Did you know that FAA-PMA parts are approved by EASA? Under the European system, they are not merely accepted – they are actually approved under the terms of a 2007 EASA decision. And that EASA approval happens automatically the moment that they are approved by the issue of the FAA PMA (without the requirement for a separate application).
There are a lot more PMA parts than many people realize. An FAA PMA is the normal approval mechanism for any company that wants to produce and sell civil aircraft parts to the marketplace but that does not possess a production certificate for a complete aircraft, engine or propeller. Major companies like Honeywell produce aircraft parts under PMA; so it is important to ensure that parts produced under this approval mechanism can be accepted in order to ensure that aircraft can keep flying with safe (approved) replacement parts.
The European Union (EU) regulations require that EASA issue certificates for the design of parts and of their installation into products subject to those EU regulations. This created a problem because when EASA was formed, several significant EU member states had long-standing agreements to accept FAA-PMA parts from the United States. This made sense for supporting European air carriers who were already using such parts.
In order to deal with this legally – while at the same time forbearing from unnecessarily inhibiting trade – EASA issued a decision that automatically approves certain FAA-PMA parts. This decision was known as EASA Decision No. 2007/003/C and it can be summarized as follows:
1) The EU needs to approve parts before they can be installed on aircraft, and this approval needs to cover design and installation eligibility
2) Member states have concluded bilateral agreements with the United States for the acceptance of FAA-PMA parts
3) As long as EU-member states continue to have bilateral agreements with the United States for the acceptance of FAA-PMA parts, it is most efficient to approve those parts in advance
4) Therefore, the 2007 decision preemptively approves all FAA-PMA parts that meet at least one out of three criteria
An FAA-PMA part only needs to meet one out of these three criteria to be considered ‘approved’ under the 2007 decision.
The first category of EASA-approved parts is FAA-PMA parts that are not ‘critical components.’ These are considered approved by EASA. No further action is required.
A ‘critical component’ is a part identified as critical by the design approval holder, or otherwise by the exporting authority. The design approval holder for a PMA is the PMA holder, so the PMA holder will be the one to know whether the part is critical. Typically, critical copmponents are identified as such because they have some sort of “hard time” feature described in the Airworthiness Limitations of the instructions for continued airworthiness (ICAs). “Hard times” can include a replacement time, inspection interval, or related procedure that is specified in the Airworthiness Limitations of the manufacturer’s ICAs.
The definition of critical component that is found in the 2007 Decision includes a caveat that the exporting authority (the United States in the case of a FA-PMA made in the US) may also designate something as critical. A mechanism for this arises when an airworthiness directive is issued against the part number, and it imposes some sort of airworthiness limitation.

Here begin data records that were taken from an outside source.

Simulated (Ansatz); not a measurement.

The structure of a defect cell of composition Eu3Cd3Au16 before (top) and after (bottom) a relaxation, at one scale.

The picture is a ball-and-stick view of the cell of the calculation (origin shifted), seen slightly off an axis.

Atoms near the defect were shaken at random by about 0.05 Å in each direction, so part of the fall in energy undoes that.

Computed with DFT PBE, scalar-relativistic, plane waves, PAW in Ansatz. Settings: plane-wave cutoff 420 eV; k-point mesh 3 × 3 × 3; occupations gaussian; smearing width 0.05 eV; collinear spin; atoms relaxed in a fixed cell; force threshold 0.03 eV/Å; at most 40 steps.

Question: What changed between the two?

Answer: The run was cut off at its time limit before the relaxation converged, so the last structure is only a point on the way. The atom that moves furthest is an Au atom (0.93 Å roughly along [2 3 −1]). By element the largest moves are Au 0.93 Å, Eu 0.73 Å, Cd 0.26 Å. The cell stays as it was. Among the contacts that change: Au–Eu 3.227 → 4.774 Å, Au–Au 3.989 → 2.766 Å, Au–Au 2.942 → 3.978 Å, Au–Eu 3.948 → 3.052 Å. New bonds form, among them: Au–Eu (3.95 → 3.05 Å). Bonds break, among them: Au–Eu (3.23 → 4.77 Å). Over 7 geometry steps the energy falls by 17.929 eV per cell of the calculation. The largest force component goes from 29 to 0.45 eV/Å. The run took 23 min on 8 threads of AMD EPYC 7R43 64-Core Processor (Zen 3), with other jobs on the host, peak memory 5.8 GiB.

Most PMA parts do not have these sort of hard times associated with them, so most PMA parts are not critical components. For these parts, EASA requests that the statement “This PMA part is not a critical component” be written in the Remarks Block of the FAA Form 8130-3.
The second category of FAA-PMA parts that are automatically considered to be approved by EASA are those for which the design data comes from a licensing agreement from the holder of the FAA design approval (type certificate or supplemental type certificate). Such parts can be identified in the FAA’s PMA database, because they will indicate that the design approval basis is a licensing agreement.
Some European importers have reached out to us in the past because of concerns about how to accept licensed non-critical parts. Because the first category addresses non-critical parts, this second category is often thought of as being limited to critical parts; however the specific language of the EASA Decision (and of the later EU-US Technical Implementation Procedures that have repeated this language in section 2.8) does not limit this category to critical parts. Therefore, licensed non-critical parts fit into both this category and also into category one. They can be accepted into the EU under either category, at the discretion of the contracting parties.
EASA requests that the statement “Produced under licensing agreement from the FAA design approval holder” be written in in the Remarks Block of the FAA Form 8130-3 for licensed parts.
The third category is for non-licensed critical FAA-PMA parts. These are only automatically approved by EASA if the PMA holder can show that the part has received an explicit approval by means of a design change or STC from EASA. This is normally accomplished when the PMA holder applies for an EASA STC through the local FAA Aircraft Certification Office, and in response EASA issues an STC to validate the PMA design.
EASA will also accept design approvals granted prior to 28 September 2003, from any of the National Aviation Authorities of the Members States of the European Union.
One feature of a FAA-PMA which makes it different from a Technical Standard Order Authorization (TSOA) is that a FAA-PMA has an inherent installation eligibility. On the PMA supplement, there is a designation of one or more types on which the PMA is eligible, and a statement about the part number(s) that the FAA-PMA part replaces. In the United States, this statement support the installers obligation to make a finding of eligibility under 14 CFR 43.13 (the installer’s obligation to ensure that the part will return the product to a condition at least equal to original or properly altered condition).
In Europe, there is a similar obligation for eligibility. The manufacturer certifies eligibility (EASA 21.A.307) and the installer ensures eligibility before installing (EASA 145.A.42(b)). So how does the EU handle PMA eligibility?
Under the 2007 Decision, EASA issued a blanket approval to the PMA part. That approval was not limited, so it is consistent with the scope described in the PMA (design, production and eligibility).
Under the Technical Implementation Procedures (TIP), EASA has gotten more specific in its approach to acceptance of PMA eligibility. The TIP explains that PMA approvals are directly accepted for installation on products “without further showing.”
In addition, EASA has stated that it will accept repair data from the United States on non-critical components when it comes in the form of a PMA (TIP Section 220.127.116.11). The TIP explains that the data is considered to be EASA-approved following its approval/acceptance by the FAA; and the process does not require application to EASA, nor does it require any compliance finding to the EASA certification basis. Where the installation of an FAA-PMA represents a major repair, the FAA data is accepted when it is presented in the form of an 8110-3 (a common form used for the approval of design data underlying a PMA part) or when it is substantiated in an FAA letter (such as the letter granting PMA).